What is so great about the US federal census? It tells you who was living in a household at the time the census was taken. In the United States, the census is taken every ten years, on the year that ends in a zero. It began in 1790, and is still going on every ten years to this day. US federal census records are released to the public seventy-two years after they were originally taken. This means that all US federal census records from 1790 to 1940 are available to the public right now, and the 1950 US federal census will be released to the public in April of 2022.

In the census records from 1790 to 1840, only the names of the heads of the household were included in the census. Everyone else was basically a checkmark under a column listing whether someone else in the household was male or female, and what age category they fell into. Some of the earlier censuses also listed whether someone was black, and if black, free or enslaved. If you know anything about your ancestors from those decades, you can sometimes figure out who was who based on the checkmarks. If not, those checkmarks will give you potential spouses, children, and other relatives to look up and if you’re lucky, discover.

After 1840, the names of everyone in the household began being listed in the 1850 census and onward. This allows you to find out the names of more of the people in your family. The ages were also listed beginning with the 1850 census, which can assist you in locating that person in subsequent census records and in vital records.

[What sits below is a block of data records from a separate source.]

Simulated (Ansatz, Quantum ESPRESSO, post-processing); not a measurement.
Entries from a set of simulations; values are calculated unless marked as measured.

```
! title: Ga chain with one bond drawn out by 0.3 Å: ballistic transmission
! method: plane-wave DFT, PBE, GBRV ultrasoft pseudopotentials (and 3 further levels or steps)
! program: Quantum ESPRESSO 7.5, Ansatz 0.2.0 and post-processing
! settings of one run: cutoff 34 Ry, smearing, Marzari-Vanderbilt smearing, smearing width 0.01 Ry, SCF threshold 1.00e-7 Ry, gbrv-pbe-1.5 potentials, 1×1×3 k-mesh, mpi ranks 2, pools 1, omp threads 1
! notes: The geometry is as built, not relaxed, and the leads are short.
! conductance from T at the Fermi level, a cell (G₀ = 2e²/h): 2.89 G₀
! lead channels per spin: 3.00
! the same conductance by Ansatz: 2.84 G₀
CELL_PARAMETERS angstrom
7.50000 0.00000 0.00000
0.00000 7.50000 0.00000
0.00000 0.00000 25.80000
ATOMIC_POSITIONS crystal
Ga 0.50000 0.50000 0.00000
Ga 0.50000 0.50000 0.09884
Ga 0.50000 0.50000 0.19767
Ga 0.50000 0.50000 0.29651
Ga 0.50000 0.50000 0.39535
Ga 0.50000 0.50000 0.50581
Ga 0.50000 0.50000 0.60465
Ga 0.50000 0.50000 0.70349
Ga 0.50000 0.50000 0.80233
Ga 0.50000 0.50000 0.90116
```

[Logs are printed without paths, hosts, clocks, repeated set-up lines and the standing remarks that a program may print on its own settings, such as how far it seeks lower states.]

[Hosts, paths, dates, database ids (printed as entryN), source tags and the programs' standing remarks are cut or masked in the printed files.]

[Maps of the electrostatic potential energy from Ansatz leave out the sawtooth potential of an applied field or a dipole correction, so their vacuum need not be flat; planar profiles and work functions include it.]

In later censuses, even more information on each person listed was added. Depending on the census, you can find such things as the person’s birthplace, birth date, birth places of both of their parents (extremely helpful in finding earlier generations even without their names), whether someone was naturalized or a resident alien, when they came to America, whether they were married, how long they had been married, what their job was, whether they could read or write, whether they were disabled or a veteran (and of which war), whether they attended school in the past year, whether they were unemployed in the past year and for how long, whether they lived in a farm or a house, whether they rented or owned their home, and how many children a woman had given birth to along with how many were still living (also extremely helpful in furthering the names on your family tree).